Historically, freedom of the press has been tenuous, as Argentine governments have controlled the supply of newsprint and withheld official advertising from newspapers and magazines that have published items not to their liking. Nevertheless, since the 1976–1983 dictatorship ended, the trend has been largely positive for liberty of expression. Many newspapers and periodicals mentioned below have websites, listed in the Internet Resources section.
Buenos Aires papers, some to a greater degree than others, are also national papers sold widely throughout the provinces. The middle-of-the-road tabloid Clarín, the Spanish-speaking world’s largest-circulation daily, sells about 340,000 copies weekdays and nearly twice that on Sundays, but its circulation is more sensitive to hard economic times than papers with a steadier niche clientele. Part of a consortium that includes TV and radio outlets, it also publishes ¡Ole!, a sports daily.
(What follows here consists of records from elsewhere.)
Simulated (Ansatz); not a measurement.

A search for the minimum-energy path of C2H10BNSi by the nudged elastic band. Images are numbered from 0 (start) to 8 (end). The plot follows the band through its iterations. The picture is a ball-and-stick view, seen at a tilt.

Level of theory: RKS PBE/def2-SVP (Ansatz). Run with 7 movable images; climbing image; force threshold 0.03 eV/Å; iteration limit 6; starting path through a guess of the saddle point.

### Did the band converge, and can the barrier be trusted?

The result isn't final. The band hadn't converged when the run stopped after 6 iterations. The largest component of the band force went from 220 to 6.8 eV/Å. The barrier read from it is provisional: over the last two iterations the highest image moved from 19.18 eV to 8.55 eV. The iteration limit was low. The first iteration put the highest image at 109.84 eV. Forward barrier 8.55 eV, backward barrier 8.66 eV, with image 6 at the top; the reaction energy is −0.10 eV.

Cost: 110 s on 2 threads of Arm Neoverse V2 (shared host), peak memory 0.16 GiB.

According to Anglo-Argentine journalist Andrew Graham-Yooll, until your obituary appears in La Nación, you’re not really dead—a comment that reflects the social standing of the capital’s most venerable (1870) daily. With a circulation of about 150,000—a quarter million on Sundays when it has an exceptional cultural section—the center-right paper was the creation of Bartolomé Mitre, who later became president.
Página 12 is the tabloid voice of Argentina’s intellectual left, and while its outspokenness is admirable, it would benefit from more rigorous editing—many articles are far too long and err on the side of hyperanalysis. Since the election of President Néstor Kirchner and his wife and successor Cristina Kirchner, it has abdicated much of its critical approach.
As Página 12 has become more establishmentarian, the new weekly Perfil (www.perfil.com, circulation about 55,000) has assumed the mantle of Argentina’s most aggressively investigative national newspaper.
The capital has three financial newspapers, which publish weekdays only: the morning Ambito Financiero, which also publishes an outstanding arts and entertainment section; the afternoon El Cronista; and Buenos Aires Económico.
With a circulation of only about 12,000, the Buenos Aires Herald is an English-language daily whose niche market correlates highly with hotel occupancy. It stresses commerce and finance, but also produces intelligent analyses of political and economic developments; its thicker Sunday edition relies on material from the Washington Post, Bloomberg News, and other international sources, and includes a locally published version of Newsweek.
The German-language Argentinisches Tageblatt (www.tageblatt.com.ar) began as a daily in 1889 but is now a Saturday weekly.
Magazines and Newsletters
Radio and Television
What was once a state broadcast monopoly is now far more diverse, thanks to privatization and the advent of cable, but conglomerates like the Clarín and El Cronista groups control much of the content. Both radio and TV tend to stress entertainment at the expense of journalism.
Radio Rivadavia, Argentina’s most popular station (AM 630, www.rivadavia.com.ar), plays popular music and also hosts talk programs. Radio Mitre (AM 790, www.radiomitre.com.ar) is the voice of the Clarín group.
Clarín and El Cronista also control TV stations and some cable service (where overseas media like CNN, ESPN, BBC, Deutsche Welle, and others are available). TV news coverage, though, can be surprisingly deep.